Even on days I don't feel well. On days where before I would have slept all day - I wait anxiously by your side for you to wake. You are my every day miracle.
I've avoided writing about this for a long time for a myriad of reasons. Mostly, pride. Right behind that, fear that I would seem ungrateful, which I am not. I wake up every day knowing how lucky I am. How the stars have somehow aligned to bring me this life, this home, this family. Sam and Samaire are my world, and I am blessed blessed blessed to inhabit it.

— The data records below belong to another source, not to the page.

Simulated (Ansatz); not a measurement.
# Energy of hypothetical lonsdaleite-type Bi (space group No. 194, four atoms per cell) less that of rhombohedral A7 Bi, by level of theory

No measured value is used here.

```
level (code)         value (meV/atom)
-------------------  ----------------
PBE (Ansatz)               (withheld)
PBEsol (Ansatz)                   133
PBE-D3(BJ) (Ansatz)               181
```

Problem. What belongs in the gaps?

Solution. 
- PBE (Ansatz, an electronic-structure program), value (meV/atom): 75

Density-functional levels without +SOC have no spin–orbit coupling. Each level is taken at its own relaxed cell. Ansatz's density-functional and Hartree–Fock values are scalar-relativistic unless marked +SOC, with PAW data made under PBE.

How to find the words? The words to explain, to put meaning to, to somehow make physical this aching in my chest? The waking in the night, the anxiousness during the day. I *want* to be unerringly happy, and by all accounts I should be and yet there is this place inside me where tears live so close to the surface. Where my skin is raw and where I feel, ultimately and undeniably vulnerable. Is this something every new mom goes through? Something that is just left over demons from my before-life? I don't know. What I do know is that this small sliver of me affects my days. Affects my life in ways I wish it wouldn't.
I skirt around the word "depression." I know what it means, I have been its bedfellow. This seems to be it's cousin, the same and yet still distant. I can fight through it often. It debilitates me not, but it hounds me relentlessly. I have days when I feel on the verge of a breakdown every second and it feels as if it takes all I have to just keep going, keep moving. I don't know how best to describe it. I obviously lack the right words.
I am hoping it's hormones. That I will wake up and it will be gone one morning. Cobwebs finally shaken off. I know that part of it is the return to "the real world" after being home with Maire for so long; of living in my own eden for a while. I know too that it's me figuring stuff out. My life is so wonderful in all its other places, the few I'm still balancing and trying to figure out nip at my heels. And of course, it's me - finding myself again. Trying hard to find, to make, to find value again in the things only I can do. Things that are not of Maire. Not of our home. Not of us, Sam and I.
Of finding the trust that she will still be here, tomorrow and the day after and the day after that.
Allowing myself that time somehow, without her.
"Allowing" not even being the right word again. "Learn" to make time is more appropriate. I no longer know how to be without her, nor do I want to be.
I know this is just another journey I'm on in this new life of mine, but so far it is by far the hardest. Maire has been such a blessing in all ways. It seems the hardest part for me in being a new mom is, well, me.